When we hear ourselves asking questions like - "Can you imagine being trapped in a body you don't belong in?" ... as if you could be switched at birth into a foreign body by accident or trickery... as if - because of its gender - your body were something you could be "trapped inside of" like an elevator in a blackout.

This attitude is nothing new in the world.  It is Gnostic in its outlook as a denial of bodily realities.  But our attitude about someone like Bruce Jenner is more than the old Gnosticism repackaged.  It is very modern in a certain way [postmodern technically].

Because it is not the rejection of the importance of the body on the basis of some philosophical rejection of material things in general.  Rather, we reject the given limits of our bodies on the basis that they conflict with our personal choices and subjective feelings.  

When my feelings are contrary to my gender, obviously my feelings are the absolute and my body is incidental.  
Think of it!  When comparing the two against each other - my feelings vs my body - my body is judged to be the incidental one!  In other words - if my feelings conflict with my body, which one ought to be altered to accomodate the other?

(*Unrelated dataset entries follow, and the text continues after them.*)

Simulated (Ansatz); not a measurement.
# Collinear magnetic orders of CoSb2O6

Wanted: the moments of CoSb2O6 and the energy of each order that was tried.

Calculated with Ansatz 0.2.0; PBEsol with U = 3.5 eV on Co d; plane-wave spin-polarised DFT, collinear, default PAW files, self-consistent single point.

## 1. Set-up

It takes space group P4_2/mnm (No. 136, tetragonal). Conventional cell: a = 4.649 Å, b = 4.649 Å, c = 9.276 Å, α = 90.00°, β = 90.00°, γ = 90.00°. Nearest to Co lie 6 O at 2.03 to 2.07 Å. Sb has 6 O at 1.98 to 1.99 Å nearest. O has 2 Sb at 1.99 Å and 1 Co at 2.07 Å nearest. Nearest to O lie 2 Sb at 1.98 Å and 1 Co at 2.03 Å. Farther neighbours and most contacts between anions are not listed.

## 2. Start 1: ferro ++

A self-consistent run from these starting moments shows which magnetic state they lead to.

Our society lives within the fiction that we can deny reality and the limits of nature simply by choosing otherwise.  That nothing is true unless we allow it to be so by willing it into existence.  That nothing is a "given" to use a technical theological term - that given things can't be true and certainly can't be good unless we accept them as true and affirm them as good.

Yet that is precisely what God tells us in His Word and shows us in His creation.

Now it is possible to push all this too far.  We are certainly more than our gender.  Moreover, it seems that gender may be part of the old creation that is passing away.  In the Resurrection, Jesus seems to indicate, our bodies will not possess gender.  We will be as the angels in Heaven.  For now though, it is not so.  And we all know the dangers of immanentizing the eschaton and of grasping after fruit that God has - for the time being - withheld.

Much has been made of Jenner's bravery.  Like many, I have mixed feelings about this.   For one thing, the word "brave" is usually reserved for those whose cause is clearly virtuous.  We would not usually call a thief "brave" because he robbed a bank in broad daylight.  Nor would we call a child molester "brave" for going public about his innermost feelings.

But there probably is some bravery in what Jenner has done.  I'm sure he's been pressured by many to use his public status to promote the "transgender cause".  And I'm sure his 'outing' has bee affirmed by many with the claim that it has helped others who struggle in the same ways.  So despite his own inner motives, like many others, I'm sure he's been thrust forward into the place we find him today.

In all, I deeply pity him and encourage you too as well.  Not as someone who is beyond redemption or hope.  He certainly isn't.  But as he is today he is most pitiable.  Short of repentance in Christ [and what a beautiful picture and help that would ACTUALLY be for struggling people] his life will not be blessed with peace.  And he will not end his days passing serenely into the next world.  He is a deeply fragmented person and bearing the penalty of our societal folly in his body.